Most of our time was spent at Monkey’s house, where the band had a practice shed. We spent long hours in that shed every day for a week. There was no air conditioning; it definitely wasn’t up to any city codes, and it was full of black widows. We didn’t care, though; we were there to drink Newcastle and soak in the experience. It wasn’t long before things started to gel with the new lineup.
This was an exhilarating moment in time for the Scarred, brewing long before we arrived.
They were working on songs for a new record, at that time called Secret Weapon FM, and there were some whispers that it might be the release that saw them finally break. One song in particular, “Anaheim,” sounded operatic in its own way. The tour we were training for was to be headlined by Cheap Sex, who were one of the biggest punk acts operating at that time.

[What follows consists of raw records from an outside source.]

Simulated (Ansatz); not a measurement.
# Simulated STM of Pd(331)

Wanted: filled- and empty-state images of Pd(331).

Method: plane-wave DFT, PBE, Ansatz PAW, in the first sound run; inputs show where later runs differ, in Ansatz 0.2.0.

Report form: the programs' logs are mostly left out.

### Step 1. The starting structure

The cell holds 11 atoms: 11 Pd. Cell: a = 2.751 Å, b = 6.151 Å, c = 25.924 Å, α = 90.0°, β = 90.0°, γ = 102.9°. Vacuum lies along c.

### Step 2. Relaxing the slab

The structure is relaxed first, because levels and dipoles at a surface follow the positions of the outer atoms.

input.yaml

Brad had spent years playing in basements, and this was what it had all been leading towards. I was going to have a featured piece of tour correspondence for a nationally circulated magazine. The Scarred, road warriors who had spent a career being rode hard and put away wet, were poised to move one rung up the ladder of success.
I’ll never forget that final practice.
The band might as well have been playing a stadium for all the energy they were putting into those songs. Everyone in the house and in the yard packed their way into that tiny shed to see the spectacle. They launched into their closer, a cover of Cock Sparrer’s “Take ‘Em All,” and we were all screaming along.
I remember making eye contact with Monkey’s brother Nate as the song reached its final chorus. We were singing it to each other, ear-to-ear smiles plastered on our teenage faces. As the final chords rang out, Justin hopped off the drum riser and onto an amp head case.
His foot went straight through, breaking his ankle.
What happened next is a blur. There was a panic, shouting, and Justin was whisked away to an emergency room down the block. It was close enough that Brad and I walked there, on a cold and windy California night, to assess the damage with everyone else. I was tasked with calling Justin’s wife, who at first thought I was joking.
Hours later, after lots of pacing and handwringing, we found out that the tour was cancelled.
This was literally on the night we were supposed to leave. After that practice we were going to load up the van, drive to San Diego, and meet up with Cheap Sex. Instead, we sat in an Anaheim emergency room while Justin was put into a cast.

There weren’t any flights back to Georgia we could jump on for another week. As Brad put it when I reached out to him about this column, “It felt like hanging out at your girlfriend’s house after a breakup.”
They tried to make the best of it for us, though, which we always appreciated. We went to Hollywood to see Amoeba Records and try to find Billy Idol’s house. There was lots of Carl’s Junior hamburgers and attempts at jokes. Things were bleak, but we tried to pretend they weren’t.
Brad wouldn’t be living out his touring dream. I wouldn’t be writing anything if I didn’t have an ending. The Scarred wouldn’t be going on the tour that might have changed their stars.
It wasn’t what it was supposed to be, but in an ironic and tangible way, it ultimately did become the tour that changed everything.
…
The Aftermath
Before I met the Scarred, I had their poster on my wall.
How insane is it to look back and be able to say that you became friends with the guys from the poster on your wall? I rode in their van. I hung out in their practice space. I slept in their houses!
About five years later, I would go on another, even more disastrous tour with them that ended with matching tattoos.
I said in the intro that No Solution changed the shape of my life, and it undeniably did. Just look at the timeline: I met the Scarred on the No Solution tour; they invited me on the next leg of the journey, and a friendship started. I flew out to tour with them in 2007 and then again in 2012. From that insane 2012 tour would come an unbreakable bond that saw me moving to California the following year.
Moreover, meeting that band made me feel like I could hack it as a writer. They invited me in; they trusted me with their stories and we ended up with something really special. Even if no one read what I wrote about it in 2007, you’re reading about it now, and that ain’t nothing.
Brad would go on to make a record and tour with his own band. I went to college for journalism and wrote a piece about the 2012 tour that was nominated for a Hearst Award. Justin didn’t make it big as a musician, but he found a different calling for his creativity and became immensely successful.
This is normally the part in Tales From the Underground where I would try to jam in a moral.
In this case, I had so much luck on my side. It was insanely lucky that I had a dad who trusted me enough to let me fly across the country and tour with a punk band from Los Angeles when I was 17. The fact that my high school best friend happened to be a good enough drummer that the Scarred would take us both on tour was another brilliant stroke of luck. Justin taking an interest in me and forming a friendship is perhaps the luckiest part of all.
If there is a moral, I guess it’s this: Take a chance when a weird and wonderful opportunity stumbles into your life. You never know where it might lead.